It can be seen from Fig. 18b that there is an increase in the value of σrr′/σrr0′ in the soil nearer the pile face at 100% consolidation while in Fig. 18c values of p′ are restored to approximately pre-pile values. In addition, it can be seen that predictions documented by Randolph et al. [7] also shown on Fig. 18c using a work-hardening elasto-plastic soil model (z/R = 0) are significantly greater than present predictions; these differences highlight the influence of the adopted modelling and constitutive model in the present study.

6.2Influence of OCR

In Figs. 19a and 19b the influence of OCR on the lateral distribution of σrr′/σrr0′ and p′/p′₀, respectively, after consolidation have been plotted. An increase in OCR results in an increase in both normalised stresses in the zone of soil surrounding the pile which is consistent with numerous findings documented in the literature. While analyses with an OCR = 4 were also carried out, the numerical noise was such that the authors have not presented it.

6.3Influence of soil type

In Figs. 20a and 20b, the influence of soil type on predictions of σrr′/σrr0′ and p′/p0′, respectively, is presented using Boston Blue Clay (BBC) parameters documented by Perri (5; also listed in Table 2). For σrr′/σrr0′, while values agree well for a value of OCR = 1, BBC predictions plot slightly higher than YBM for a value of OCR = 2; however, both sets of predictions appear to agree for the variation in p′/p0′ for both a value of OCR = 1 and 2.

6.4Influence of constitutive model

As mentioned previously, and presented in the following section, the authors have adopted the MCC soil model for the purpose of evaluating pile group installation effects. Prior to pile group analysis, the results of single pile long-term stresses evaluated using CEM in conjunction with the MCC and MIT-S1 have been compared in Fig. 21. It can be seen that the numerical noise is eliminated when using the MCC model which is available within the commercial version of PLAXIS. Since the MCC will be used for investigating pile group installation effects, only comparisons at realistic pile spacings are made in Fig. 21 i.e. r/R>5. It can be seen that MCC gives reasonable predictions of p′/p0′ compared to the more advanced MIT-S1 model for r/R >  5.
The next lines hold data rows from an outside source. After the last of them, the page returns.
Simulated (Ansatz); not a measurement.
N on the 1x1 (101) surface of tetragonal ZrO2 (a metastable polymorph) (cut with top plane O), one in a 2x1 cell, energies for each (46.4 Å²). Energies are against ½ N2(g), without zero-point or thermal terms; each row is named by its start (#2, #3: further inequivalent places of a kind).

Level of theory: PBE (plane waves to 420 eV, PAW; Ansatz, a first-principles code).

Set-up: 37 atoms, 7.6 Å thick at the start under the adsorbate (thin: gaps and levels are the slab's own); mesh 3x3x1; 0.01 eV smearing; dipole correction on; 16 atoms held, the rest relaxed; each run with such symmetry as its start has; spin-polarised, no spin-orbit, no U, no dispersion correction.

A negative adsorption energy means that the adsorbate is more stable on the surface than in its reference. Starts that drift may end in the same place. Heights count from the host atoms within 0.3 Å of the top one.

7.1Comparison of single pile predictions

In order to consider the influence of piles installed in a group, the authors adopt the VTE method outlined in Section 4.2. In Figs. 22a and 22b, predictions of single pile installation stresses after pile installation and after consolidation evaluated using VTE have been compared to traditional CEM predictions (with z/R = 0). Measured data documented by Hunt [22] and data from a single pile installed in Belfast estuarine silt reported by McCabe et al. [29] have also been included in Fig. 22a; although comparison to the latter is only indicative since different soil parameters have been adopted, both sets of data show good agreement. At realistic pile spacings (i.e. r/R >  5), predictions evaluated by VTE show surprisingly better agreement to field data. Moreover, predictions of p′/p0′ after both pile installation and consolidation evaluated by both approaches show reasonably good agreement in Fig. 22b for r/R >  5. Traditional cavity expansion predictions documented by Randolph et al. [7] have also been included in Fig. 22b and show good agreement to the MCC predictions.

From the results presented in Fig. 22, it can be deduced that the VTE method gives reasonable predictions compared to traditional CEM predictions for r/R >  5, i.e. at locations of neighbouring groups piles; therefore only group installation effects over-and-above those owing to each pile’s own installation is considered in the subsequent sections.

7.2Group effects after installation

The authors have adopted the conventional N×N square formation of N piles as the basis of the pile group study. In Fig. 23, contours of excess pore pressures surrounding a group with N = 9 (3²) after installation has been plotted. It is clear from the shape of the contours shown in Fig. 23 that the pore pressures surrounding a group cannot be adequately captured by an equivalent 2-D analysis.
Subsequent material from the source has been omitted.